15th/16th C, Northern Elm, Shanxi. Beautifully carved; original iron pulls and hand-hammered nails; good condition. 84″ w, 24″ d, 30.5″ h
This table exhibits an early traditional style and construction. The top is made of a floating panel for adjusting to changing climate, and is attached to the frame members with standard mitered, mortise-and-tenon joints. The legs are visibly tenoned through to the top.
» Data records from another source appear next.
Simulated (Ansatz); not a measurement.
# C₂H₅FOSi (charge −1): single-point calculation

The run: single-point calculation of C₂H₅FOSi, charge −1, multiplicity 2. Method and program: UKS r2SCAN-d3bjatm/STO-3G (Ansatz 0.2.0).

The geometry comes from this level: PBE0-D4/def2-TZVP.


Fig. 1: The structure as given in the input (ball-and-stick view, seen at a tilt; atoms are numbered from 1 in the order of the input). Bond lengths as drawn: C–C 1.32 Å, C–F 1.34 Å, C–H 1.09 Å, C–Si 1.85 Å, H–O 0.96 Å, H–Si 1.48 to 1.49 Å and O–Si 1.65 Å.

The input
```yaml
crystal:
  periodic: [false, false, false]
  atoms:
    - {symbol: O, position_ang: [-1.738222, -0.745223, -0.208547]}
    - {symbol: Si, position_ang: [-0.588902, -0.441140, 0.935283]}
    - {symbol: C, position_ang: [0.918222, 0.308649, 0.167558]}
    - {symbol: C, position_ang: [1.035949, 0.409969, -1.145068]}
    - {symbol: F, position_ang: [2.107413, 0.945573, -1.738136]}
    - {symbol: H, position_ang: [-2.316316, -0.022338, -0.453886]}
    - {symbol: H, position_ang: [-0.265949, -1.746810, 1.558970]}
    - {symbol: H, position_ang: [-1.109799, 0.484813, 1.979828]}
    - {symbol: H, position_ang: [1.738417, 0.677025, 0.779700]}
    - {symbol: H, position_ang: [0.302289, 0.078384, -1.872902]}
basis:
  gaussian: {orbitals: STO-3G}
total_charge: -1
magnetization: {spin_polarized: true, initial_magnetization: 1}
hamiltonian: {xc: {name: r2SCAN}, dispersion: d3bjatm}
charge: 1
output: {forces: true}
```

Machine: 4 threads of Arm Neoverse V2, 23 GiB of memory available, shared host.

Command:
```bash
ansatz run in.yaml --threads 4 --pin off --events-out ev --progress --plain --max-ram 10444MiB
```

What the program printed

The table has three drawers below the top, and four “taohuan” panels below these drawers. (“Taohuan” is the general Chinese term for narrow, usually horizontally oriented decorative panels associated with early style traditional furniture in China). Each drawer front has a panel carved with a recessed oblong-shaped design with cusps and beading around the edge. The spindly iron drawer-pulls are original. The taohuan panels have beaded borders and lobed ends, with each one decorated with a carved rosette in the middle. The drawers and taohuan panels are separated by “sword ridge” molded stretchers and same shape struts. Scattered around the drawers and the taohuan panels are hand-hammered boss-head nails. The apron stretches from a long narrow center to a wide floriated apron-head at each end. The long spandrels along the legs have floriated edges. Each end of the table has a recessed panel and double stretchers between the legs.
The original dark lacquer on the table top has faded, leaving patches of it scattered around the top, exposing the natural color of the wood deepened and became richer polished with natural tree lacquer. Nothing has been done to compromise this piece since it was found in Shanxi and brought to Beijing.